Although the initial problems were solved by making space and time relative to the chosen observer, this solution (of course) was not consistent with 3D space (= Euclidean space) and constant time of Newton Mechanics. This problem, however, was tackled by the renowned Jewish-German mathematician Hermann Minkowski (1864 - 1909). In 1907 he showed that the 'relativity of space and time' can be mathematically accepted in a so-called Euclidean spacetime: Three spatial dimensions to which time has been added as a fourth dimension. So in fact we are dealing with a flat, i.e. non-curved, four-dimensional spacetime.
In terms of the Sphere Observer, however, the space time is by definition curved because of its shell structure. A 'non-curved space time' can at most mean that its curvature is negligibly small because the afterworld of that space time contains absolutely no matter. Minkowski's spacetime is therefore a spacelike spacetime and as such it fits only with intergalactic space.

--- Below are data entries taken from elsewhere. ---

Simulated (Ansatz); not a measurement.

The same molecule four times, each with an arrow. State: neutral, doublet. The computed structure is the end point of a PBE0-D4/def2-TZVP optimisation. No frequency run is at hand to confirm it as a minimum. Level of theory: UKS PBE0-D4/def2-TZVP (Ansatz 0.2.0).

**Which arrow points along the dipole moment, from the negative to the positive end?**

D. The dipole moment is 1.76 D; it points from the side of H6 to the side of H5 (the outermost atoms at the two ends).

The fact that Minkowski's space-time is called Euclidean, therefore, is not transparent. The name 'Euclidean' indeed suggests that this is a 3D space as we people know it. The impression is being conveyed that this four-dimensional (4D) spacetime differs so little from the usual 3D space with constant time, that today's (modified) western physics is coming away unharmed. By mixing up the concepts space and spacetime as well, this effect is obviously increased. In favor of Newton mechanics, the illusion is thus maintained that 3D space with constant time does really exist.
In this way, modified Western physics seems to be able to ignore the abstract two-dimensional spacetime or the earlier world of the Sphere Observer, as assumed earlier because of the sensitivity-hypothesis, and, in fact, confirmed by Einstein with his absurd discovery of the cause of gravity as we know it. But appearances are deceptive ...
Space and spacetime are clearly totally different physical quantities.
4D Minkowski spacetime, for example, only has a mathematical significance, not a physical one. So it’s absolutely not an ordinary-like 3D space, as has been thought frequently, but an abstract spacetime.
Note 35 According to Paul Ehrenfest, a colleague and very good friend of Einstein's, who considered multi-dimensionality as his favorite subject, only a 3D space can have a physical meaning. With complex integral calculations he was able to demonstrate that 4D spacetime, and in fact every spacetime with a different set of dimensions, should be regarded as an assumption. Just as you can project a 3D Earth on a 2D plane, 3D space is in fact an image of the points in 4D spacetime, that occur simultaneously from our perspective. If physical space would have more than three dimensions, this projection from 4D spacetime could not take place. Thereby, our visible universe would no longer have a right to exist. Ergo: physical space must have three dimensions.*
So in order to be able to utilize Minkowski spacetime in actual practice, events defined in the usual classical way, i.e. in normal Euclidean space (3D) with constant time, can easily be converted to 4D Minkowski spacetime using Pythagoras’ theorem. This so-called coordinate transformation is executed as follows:
An observer can roughly estimate the spatial distance between two random events A and B, but the "interval in time", he can only measure with his own (atomic) clock, not as a "distance in time".
However, the distance in time can easily be calculated by multiplying the time interval as measured by the clock, by the speed of light, about 300,000 km/s (in vacuum 299,792,458 meters).
Suppose that the interval of time between events A and B, as measured by the observer, is ten minutes, then the distance light travels in space would roughly equal 10 x 60 x 300,000 km.The interval in time between the two events has so become a spatial distance. {Note The velocity of light must therefore be considered as a constant (c).}

The interval in spacetime is now obtained using Pythagoras’ theorem (see Fig.). "Take the square of the distance between two events (AB) and the square of the distance that light would travel in the period of time between the two events (AC): subtract the smaller of these squares from the larger one and obtain the square of spacetime distance between the two events (BC) '.
C is the intersection point on a circle with radius AC, which is determined by the perpendicular line on line AB through point B. The radius AC is the measured time (10x60 seconds) multiplied by the speed of light.
It soon became apparent, conspicuously, that classical calculations of spatial intervals were more accurate when converted to intervals of spacetime using Pythagoras' theorem.* Thanks to a 'calculation tool' added by Minkowsky - I will come back to this later - it even turned out that this also applies to areas where there is material. So abstract 4D Minkowski spacetime turns out to be more reliable than the concrete 3D Euclidean space with its constant time we humans can perceive. Minkowski spacetime can therefore be interpreted as an abstract four-dimensional reality.
But note: The latter is only partially true, as will be shown later.